Google's Approach to Large-Scale A/B Experimentation in Infrastructure

A/B experimentation is commonly associated with user interface tweaks, but at Google, it extends to critical infrastructure enhancements. By optimizing components like memory allocators and kernel schedulers, substantial savings in compute resources and reduced latency can be achieved for millions of users. However, the inherent risks of experimenting with such foundational changes necessitate a robust methodology.

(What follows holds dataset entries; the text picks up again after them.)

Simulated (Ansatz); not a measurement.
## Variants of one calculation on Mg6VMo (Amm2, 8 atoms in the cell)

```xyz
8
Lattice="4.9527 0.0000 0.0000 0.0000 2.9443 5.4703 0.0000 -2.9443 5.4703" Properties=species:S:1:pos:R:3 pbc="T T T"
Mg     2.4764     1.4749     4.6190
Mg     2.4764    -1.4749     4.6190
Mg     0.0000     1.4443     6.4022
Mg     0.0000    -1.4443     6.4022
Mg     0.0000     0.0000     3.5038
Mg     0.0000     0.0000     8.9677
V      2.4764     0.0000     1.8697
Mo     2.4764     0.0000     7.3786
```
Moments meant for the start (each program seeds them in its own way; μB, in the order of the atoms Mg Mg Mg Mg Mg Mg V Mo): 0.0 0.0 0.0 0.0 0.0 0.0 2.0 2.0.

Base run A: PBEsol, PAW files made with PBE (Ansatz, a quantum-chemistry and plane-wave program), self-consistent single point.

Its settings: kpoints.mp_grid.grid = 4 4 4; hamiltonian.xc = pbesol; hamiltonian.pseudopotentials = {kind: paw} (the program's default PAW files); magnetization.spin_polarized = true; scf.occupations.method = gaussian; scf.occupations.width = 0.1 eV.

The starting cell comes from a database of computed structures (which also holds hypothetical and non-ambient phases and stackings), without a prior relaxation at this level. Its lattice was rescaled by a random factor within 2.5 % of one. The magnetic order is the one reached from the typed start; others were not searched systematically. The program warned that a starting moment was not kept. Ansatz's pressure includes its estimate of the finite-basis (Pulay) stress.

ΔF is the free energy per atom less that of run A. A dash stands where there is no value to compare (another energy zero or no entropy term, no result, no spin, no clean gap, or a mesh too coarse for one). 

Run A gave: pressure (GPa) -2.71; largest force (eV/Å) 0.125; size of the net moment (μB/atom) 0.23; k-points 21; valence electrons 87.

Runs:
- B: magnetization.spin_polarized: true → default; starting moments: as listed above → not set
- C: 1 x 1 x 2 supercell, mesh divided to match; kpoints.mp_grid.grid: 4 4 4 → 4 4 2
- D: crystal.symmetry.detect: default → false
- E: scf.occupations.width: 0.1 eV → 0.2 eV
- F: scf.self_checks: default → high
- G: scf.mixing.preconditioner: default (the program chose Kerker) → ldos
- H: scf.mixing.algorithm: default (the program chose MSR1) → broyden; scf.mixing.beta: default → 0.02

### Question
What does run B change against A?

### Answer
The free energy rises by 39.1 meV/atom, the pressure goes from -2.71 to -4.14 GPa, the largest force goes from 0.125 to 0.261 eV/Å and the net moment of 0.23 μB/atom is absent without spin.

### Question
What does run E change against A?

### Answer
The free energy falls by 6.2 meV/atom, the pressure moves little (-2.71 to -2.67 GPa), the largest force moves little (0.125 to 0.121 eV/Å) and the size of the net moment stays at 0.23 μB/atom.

This article outlines the key principles of Google's A/B experimentation framework, honed over years of practice. It emphasizes four core pillars:

Application-level vs. machine-level experimentation
Maintaining a balanced setup
Ensuring binary hermeticity
Selecting the right performance metrics

Importance of Infrastructure Experiments

Infrastructure experiments target essential components such as operating systems, core libraries, and compilers. These experiments are crucial for unlocking performance enhancements that application-level tests cannot achieve alone. Key areas of focus include:

Core Libraries: Optimizations here can significantly impact all binaries across the fleet.
Compiler: Adjustments to compilation flags can yield performance gains without altering source code.
Kernel: Improvements in memory management and scheduling can enhance overall machine efficiency.
Cluster Management: Decisions made by systems like kube-scheduler affect performance and resource utilization.

Measuring Improvement Scale

While large optimizations are easy to quantify, many of Google's infrastructure improvements yield sub-1% gains. Although these changes may seem minor individually, they accumulate over time, leading to significant overall enhancements. A systematic framework is crucial for tracking and measuring these incremental changes.

Challenges of Application-Level Experimentation

Evaluating infrastructure changes through specific applications presents challenges:

Selection Bias: Some applications may not effectively represent the impact of certain changes.
Lack of Fleet Representation: A limited application set may not reflect overall fleet behavior.
Invisible System-Wide Benefits: Isolated measurements may miss broader impacts on co-located applications.
Technical Constraints: Fundamental changes cannot be accurately assessed through application-level tests.

Adopting Machine-Level Experimentation

Google addresses these challenges by implementing changes at the machine level rather than at the application level. This allows for comprehensive measurement across all workloads on a machine, capturing effects that application-level tests might overlook.

Experiment Implementation

Typically, 1% of the fleet is designated for both experimental and control groups, with a gradual rollout following established best practices. Continuous data collection during this process allows for performance impact analysis and regression detection.

Ensuring a Balanced Setup

The success of an experiment relies on the careful selection of machines. Both experimental and control groups must represent the fleet accurately, with balanced proportions of machine types. A mismatch can lead to skewed data, invalidating results.

Maintaining Binary Hermeticity

When modifying library behavior, binaries must be recompiled to include experimental changes, which only activate on designated machines. A two-step rollout process is essential for ensuring reliable rollbacks and minimizing production disruptions.

Key Performance Metrics

Infrastructure experiments focus on metrics that reflect application and machine performance rather than superficial engagement metrics. Important measures include:

Application Productivity: Defined metrics capture the work done by applications.
Machine-Level Performance: Metrics like cache misses and memory bandwidth provide additional insights.
Reliability: Monitoring for abnormal terminations and timeouts ensures new changes do not introduce failures.

Statistical Analysis Tools

Analyzing collected data is critical for understanding the impact of changes before full rollout. Advanced statistical tools match jobs in experimental and control groups, allowing for reliable performance comparisons across the fleet.

In conclusion, as cloud infrastructure grows, optimizing resource efficiency becomes essential. Implementing a rigorous A/B experimentation framework is vital for validating optimizations, presenting challenges that require careful management and analysis.